Nov 28, 2024
Posted by
Kirk Laurence Roybal
As a PostgreSQL guy, it really makes you wonder why a built-in job scheduler is not a part of the core PostgreSQL project. It is one of the most requested features in the history of ever. Yet, somehow, it just isn’t there.
Essentially, a job scheduler is a process that kicks off in-database functions and procedures at specified times and runs them independently of user sessions. The benefits of having a scheduler built into the database are obvious: no dependencies, no inherent security leaks, fits in your existing high availability plan, and takes part in your data recovery plan, too.
The PostgreSQL Global Development Group has been debating for years about including a built-in job scheduler. Even after the addition of background processes that would support the feature (all the way back in 9.6), background job scheduling is unfortunately not a part of core PostgreSQL.

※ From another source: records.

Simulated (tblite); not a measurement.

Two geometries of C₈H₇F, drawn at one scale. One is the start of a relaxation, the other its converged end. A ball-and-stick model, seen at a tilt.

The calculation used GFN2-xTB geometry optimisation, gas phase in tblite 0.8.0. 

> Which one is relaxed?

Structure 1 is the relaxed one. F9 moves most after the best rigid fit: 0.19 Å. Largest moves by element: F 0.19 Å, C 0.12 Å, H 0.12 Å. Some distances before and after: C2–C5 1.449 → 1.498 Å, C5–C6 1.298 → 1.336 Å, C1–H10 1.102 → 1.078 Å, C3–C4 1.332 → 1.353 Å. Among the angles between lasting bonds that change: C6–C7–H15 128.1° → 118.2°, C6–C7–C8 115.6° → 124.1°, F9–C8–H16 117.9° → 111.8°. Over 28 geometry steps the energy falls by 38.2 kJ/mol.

So being the PostgreSQL lovers we are at Timescale, we decided to build such a scheduler so that our users and customers can benefit from a job scheduler in PostgreSQL. In TimescaleDB 2.9.1, we extended it to allow you to schedule jobs with flexible intervals and provide you with better visibility of error logs.
The flexible intervals enable you to determine whether the next run of the job occurs based on the scheduled clock time or the end of the last job run. And by “better visibility” of the job logs, we mean that they are also being logged to a table where they can be queried internally. These were extended to prevent overlapping job executions, provide predictable job timing, and provide better forensics.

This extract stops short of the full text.